Saturday, July 14, 2012

The Corner of Microtel and Hell

Day Three at the corner of the Microtel and Hell. Craig often tells me this blog makes my life seem much more glamorous than reality. Well this is reality.

We are cleaning out sixty plus years of accumulation from my parents' home to prepare for its sale. Actually, it's more like 100 plus years of  stuff since my parents became the keeper of their family histories when their parents died.

I feel some obsessive responsibility to carry on the tradition and move the ancestral scraps into storage at my house. All the little glimpses into lives that passed so quickly. A temporary teaching license issued to my grandfather so he could feed his family by teaching second grade during the depression. Birth, marriage and death announcements of great-grandparents. Little snippets from my own childhood in the form of report cards, graduation and baptism announcements, letters from camp, etc... Engineering texts and school yearbooks of my father's. Recipes from my mother written in shorthand.  And the boxes of old photos.

A certain degree of guilt bubbles up when I realize I can't pack the car with another set of my mother's china and my grandmother's crystal to sit unused with the other three sets of ancestors' Sunday dishes already harbored in my kitchen cabinets.  The antique rocker, caned bench, and desk won't fit in the CRV. The cute vintage garden cart must be left behind, and the nineteenth century collar box crammed with saved bits of brittle newspaper clippings detailing family griefs and triumphs may well end up at the town dump.

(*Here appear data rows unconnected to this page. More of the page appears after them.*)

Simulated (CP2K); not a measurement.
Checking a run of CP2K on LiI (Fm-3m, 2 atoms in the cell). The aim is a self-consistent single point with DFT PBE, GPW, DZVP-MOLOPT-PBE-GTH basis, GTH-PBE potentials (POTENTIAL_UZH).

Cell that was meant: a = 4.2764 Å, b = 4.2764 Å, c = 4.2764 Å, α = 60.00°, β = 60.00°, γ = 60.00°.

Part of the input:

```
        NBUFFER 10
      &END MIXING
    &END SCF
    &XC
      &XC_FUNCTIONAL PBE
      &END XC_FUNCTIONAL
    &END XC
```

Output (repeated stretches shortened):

It's not that I don't care. It's just that I'm not prepared to transport the family historical museum to the closets of my house to create the same nightmare for my son someday. And if you think I'm kidding about the museum, my great uncle Willard actually housed his own in the basement of his Craftsmen bungalow.  I took the free tour several times in childhood.  So tomorrow will be about sorting and tossing.

Tonight I begged my sister-in-law to mount the mechanical pony in the lobby at Walmart so I'd have a photo for this blog post, but she declined to humiliate herself.  She could have ended up featured in the People of Walmart.

At the local bar tonight, we were tempted to make an announcement that we'd left all the doors unlocked at our ancestral home. Come and get it! After all, it might make our job a lot quicker! (You know I jest?)

See.  Life's not always a beach!  In fact, it's a giant case of insomnia from chugging too much Diet Pepsi and not getting enough exercise.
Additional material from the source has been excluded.